ST. PETERSBURG — Leah Martin wears a purple pin with her daughter's smiling face on it everywhere she goes.
At the gas station where she works, startled strangers stop her to point at the button.
"That girl was on HLN! That girl was on CNN!"
"I know, I was there," Martin tells them. "I'm her mom."
She usually stops there.
Leah Martin doesn't like to revisit the last night she saw her 17-year-old daughter two months ago:
Rising from a brown armchair just inside the family's home at 2808 17th Ave. S, Morgan Martin told her mother and older sister she was going outside to talk to someone. Four months pregnant, she walked out the front door wearing fuzzy pink slippers, gray pajama pants and a white tank top, carrying nothing more than a cellphone.
She never came back.
That was July 25.
In the time since, Morgan's friends and family have tried everything they can think of to keep Morgan's name, and their hope of finding her, alive.

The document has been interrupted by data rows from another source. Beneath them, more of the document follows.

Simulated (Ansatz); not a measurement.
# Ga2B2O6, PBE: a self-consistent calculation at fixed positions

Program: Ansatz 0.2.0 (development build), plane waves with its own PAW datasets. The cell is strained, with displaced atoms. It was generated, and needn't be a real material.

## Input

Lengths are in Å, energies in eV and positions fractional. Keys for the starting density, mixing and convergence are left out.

St. Petersburg police said they've progressed in the case, but declined to outline specifics. It's still a missing person investigation, though homicide detectives have been kept abreast of any developments.
With every passing day, it becomes less likely that Morgan will be found alive.
But as far as Morgan's friends and family are concerned, Morgan is still out there. They just need to find her.
First they handed out fliers. Hundreds of them.
When that wasn't enough, Morgan's sister, Sierra Cahill, 20, turned to Facebook. Nearly 2,900 users have liked the page, "Hope for Morgan Martin."
The family consulted a psychic, who envisioned the girl in a basement.
Last month, more than 50 people attended a candlelight vigil. They sang songs and said prayers. Several signed a neon poster in the family's living room.
"I just have something I need to tell her," one girl said as she put pen to paper.
"It's weird," said Leah Martin. "Everyone's taken this really personally. People I've never seen before, people who I haven't spoken to in years — they're all coming out of the woodwork. It's like Morgan was all of ours."
Morgan's story has been broadcast on national television and picked up by papers across the state and as far away as Walla Walla, Wash.
Those closest to the teen wear T-shirts that ask, "Where's Morgan?"
Her face has been reproduced on dozens of buttons. The pins are being sold to raise money to contribute to a reward offered for information in Morgan's disappearance. So far, the buttons have brought in more than $140.
"I just don't want people to forget about her," said friend Donesha Yawhite, 20, who designs and sells the buttons. "I just want everyone to remember that she's a person, and she's out there somewhere while we're all going about our lives."
Morgan's family will never forget.
They've already begun to plan her 18th birthday. It's Dec. 1. She'd be nearly nine months pregnant then.
"You're famous now, Morgan," she announces to her daughter's empty bedroom. "If you only knew. Please come home."